Hi, Darcie. Actually, I believe that there should be multiple authorizers of charter schools, including local boards of education and universities. I've stated this multiple times.
I also agree that a Hebrew immersion charter school is pretty sketchy; sounds a bit like public funding of a yeshiva.
As NJ moves forward with charter school expansion, we shouldn't target effective school districts — like Highland Park — but chronically failing districts. My point is that the charter legislation proposed by your group is aimed at hamstringing charter schools where we don't need them, but the effect is to hamstring them where we do.
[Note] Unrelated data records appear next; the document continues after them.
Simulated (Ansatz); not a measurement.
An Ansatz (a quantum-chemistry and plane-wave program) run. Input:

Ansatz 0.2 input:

I'd fully support different legislation that puts our energies where the kids need them most, which is not in Highland Park.
Thanks for your response, but now I am confused. You say you are in favor of multiple authorizers, including local boards of education, but still assert that this legislation will 'hamstring' charter schools in districts that need them by giving the local boards a voice. Can you clarify?
In the interest of fairness I would also like to post the Policy Goals of Save Our Schools NJ. Your original post significantly misrepresented the position of this grassroots organization, and unfairly painted it as only being interested in representing 'wealthy, low minority suburbs'.
We support:
1. Fully funding the school funding formula, so that every child can have access to a high-quality public education
2. Local community control over the establishment of new charter schools
3. Greater accountability and transparency of charter school finances and educational performance
We oppose:
Reductions in State resources that support high-quality education for every child
Unfettered expansion of charter schools regardless of quality or host community wishes
Taxpayer funded vouchers that pay for private or religious education
Use of for-profit companies to manage public schools
I continue to challenge what appears to be your belief that any charter school in a Type I district is a good option and that those communities should have no say. While I appreciate that you state that “as we move forward” districts like Highland Park should not be targeted, but the bullseye is already on our chest! We are already losing funding to two charter schools, and the addition of Tikin Olam, if approved, would potentially devastate our district. What do you propose we do while we wait for Trenton to decide that they shouldn't mess with successful districts in their ferver to expand charters?
Hatikvah was approved last year solely for East Brunswick. When they were unable to draw enough students from that community they were given permission by the DoE to pull students from Highland Park, without our consent. In the coming years, as that charter grows, we will potentially lose hundreds of thousands of dollars to a charter we never had a say in.
What if we replaced Highland Park with Lawrence Township, and New Brunswick with Trenton? Would you feel so comfortable making pronouncements if it was your school budget on the line? Would you still wait for Trenton to decide your district's fate? I grew up in Pennington. I know your area. Parents there would not be any happier than we are in Highland Park to be losing programs to charters that they don't need or support. Perhaps when this issue becomes more than a hypothetical for your district you will understand why the parents in towns like Princeton, East Brunswick, South Brunswick, Millburn, Highland Park and yes, even towns like New Brunswick, are standing up not just for our kids, but for all NJ kids.